My morning ablutions were rudely interrupted, on Monday, by Stuart Rose, announcing on Radio 4 a dramatic new £200m eco-plan. I cut myself shaving as he reeled off some of the 100 exciting initiatives, including plans to go carbon neutral, use recycled plastic bottles to make all its polyester clothing, sell Fairtrade-only cotton T-shirts, power stores using food waste and introduce a new labelling scheme for air-freighted food. At no extra cost to the customer. This was not just an eco-plan, this was an M&S eco-plan, appearing to trump all the previous efforts of Tesco, Sainsbury's, Asda, Co-op et al.
Then, as The Grocer was going to press, news emerged of an even more ambitious plan, by Tesco, costing at least £500m - in addition to the £100m already earmarked by the multiple through its Sustainable Technology Fund in August last year. The sheer scale and breadth of its remit, including carbon footprint labelling of every own-label product it sells, a reduction in energy emissions from new stores by 50% by 2020, and many more (see p28) was designed not just to pee on M&S's ecological fireworks, but, in its timing, appeared also to be designed to take the wind out of the sails of Asda's announcement in early February of commendable efforts to drive through
industry-wide measures to combat global warning.

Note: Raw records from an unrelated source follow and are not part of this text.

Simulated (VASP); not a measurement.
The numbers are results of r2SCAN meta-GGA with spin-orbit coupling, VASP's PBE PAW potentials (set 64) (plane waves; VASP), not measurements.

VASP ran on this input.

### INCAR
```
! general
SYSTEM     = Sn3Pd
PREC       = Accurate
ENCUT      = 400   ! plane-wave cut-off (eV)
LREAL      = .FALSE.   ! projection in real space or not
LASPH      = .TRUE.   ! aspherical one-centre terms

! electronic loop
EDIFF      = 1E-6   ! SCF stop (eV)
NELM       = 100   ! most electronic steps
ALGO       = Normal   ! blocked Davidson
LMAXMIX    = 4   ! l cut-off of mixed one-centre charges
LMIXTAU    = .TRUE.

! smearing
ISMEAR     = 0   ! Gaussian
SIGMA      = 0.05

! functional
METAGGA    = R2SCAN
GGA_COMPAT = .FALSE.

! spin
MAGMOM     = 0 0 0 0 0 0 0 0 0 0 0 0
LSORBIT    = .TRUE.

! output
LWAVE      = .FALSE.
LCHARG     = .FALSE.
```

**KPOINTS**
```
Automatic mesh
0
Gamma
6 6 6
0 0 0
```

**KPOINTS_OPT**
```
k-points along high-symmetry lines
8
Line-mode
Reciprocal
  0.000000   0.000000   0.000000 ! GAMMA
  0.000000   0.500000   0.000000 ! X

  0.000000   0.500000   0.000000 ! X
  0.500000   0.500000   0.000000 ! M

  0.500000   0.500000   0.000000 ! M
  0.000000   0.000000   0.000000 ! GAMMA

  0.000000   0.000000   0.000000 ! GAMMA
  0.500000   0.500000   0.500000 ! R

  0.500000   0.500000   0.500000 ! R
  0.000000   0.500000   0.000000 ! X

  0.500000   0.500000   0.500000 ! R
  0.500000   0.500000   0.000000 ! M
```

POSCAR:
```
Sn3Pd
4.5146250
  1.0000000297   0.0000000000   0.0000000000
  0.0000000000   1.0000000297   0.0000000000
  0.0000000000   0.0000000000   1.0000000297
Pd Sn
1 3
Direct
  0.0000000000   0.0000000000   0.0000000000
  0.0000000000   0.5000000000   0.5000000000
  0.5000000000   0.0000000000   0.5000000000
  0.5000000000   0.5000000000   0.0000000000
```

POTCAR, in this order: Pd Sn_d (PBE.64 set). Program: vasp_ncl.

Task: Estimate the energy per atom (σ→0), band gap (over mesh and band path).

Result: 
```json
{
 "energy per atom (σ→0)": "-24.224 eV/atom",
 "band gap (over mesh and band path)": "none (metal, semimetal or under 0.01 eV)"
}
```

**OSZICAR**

There's no question: Tesco sees the environment not just as a moral obligation but a competitive advantage, and regrettably, I think that's right. You've got to wonder how realistic it is for Asda and Sainsbury's to share distribution centres. What might the Competition Commission say about such collusion, even if it has the best of intentions? Once again, Tesco has raised the bar. It's in competition to catch up that the planet will ultimately benefit.